Saddling the mining industry with more pathfinder work

20th June 2014 By: Martin Creamer - Creamer Media Editor

Saddling the mining  industry with more  pathfinder work

The mining industry has played a key role in South Africa’s economic development for more than 140 years, which has transformed South Africa into the most industrialised country in Africa, and it remains a major factor in the economy, with significant contributions to employment numbers and export earnings. It attracts foreign direct investment, creates gross domestic product and contributes to proper transformation in the economy, the Chamber of Mines adds.

Now there are many who want the industry to go much further in the decades ahead and one of them is veteran research commentator Dr RE (Robbie) Robinson, who wants jobs created on a mammoth scale plus dramatically improved primary and secondary education – with the mining industry playing a significant role.

On the future of the mines themselves, Robinson believes gold and platinum mines can be expanded in the short term by using a proven low-cost and safe, selected blasting mining technique and, in the longer term, using AngloGold Ashanti’s new raiseboring technology.

On surface, he envisages mining clusters with education and income-generating opportunities by way of agricultural small lot activities on a self-financing basis using high-efficiency hydroponic fertigation methods extensively, including on slimes dams.

He proposes the production of bioethanol as a main product and calculates that one mine-linked family would be capable of producing three tons of ethanol fuel a year, or the equivalent of 15 barrels of oil.

He envisages schools employing computerised digital education and pupils interacting with mining activities and research.

“Such pathfinder work by the mining industry is by far the most rapidly effective strategy with the highest probability of success for a solution to the overall national problem,” says Robinson.

South Africans are dreaming up new things in the hope of creating new forward movement for mining, which, as the chamber rightly points out, continues to be “the flywheel of the South African economy”.
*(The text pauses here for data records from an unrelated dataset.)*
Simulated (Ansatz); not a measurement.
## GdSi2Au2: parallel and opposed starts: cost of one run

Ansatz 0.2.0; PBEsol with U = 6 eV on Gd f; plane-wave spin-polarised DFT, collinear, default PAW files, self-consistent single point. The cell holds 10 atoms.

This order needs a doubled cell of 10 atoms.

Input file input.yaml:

The Framework Agreement for a Sustainable Mining Industry arrived at last year by the who’s who of mining, and even attended by the Association of Mineworkers and Construction Union, shows a groundswell of common thinking and willingness to innovate.

Signatories recognised that the mining industry is central to South Africa’s economy and job creation and that urgent steps are needed to strengthen the sector. The parties committed to implementing new measures that bring about lasting change.

Still ahead is the tough part of actually walking that talk.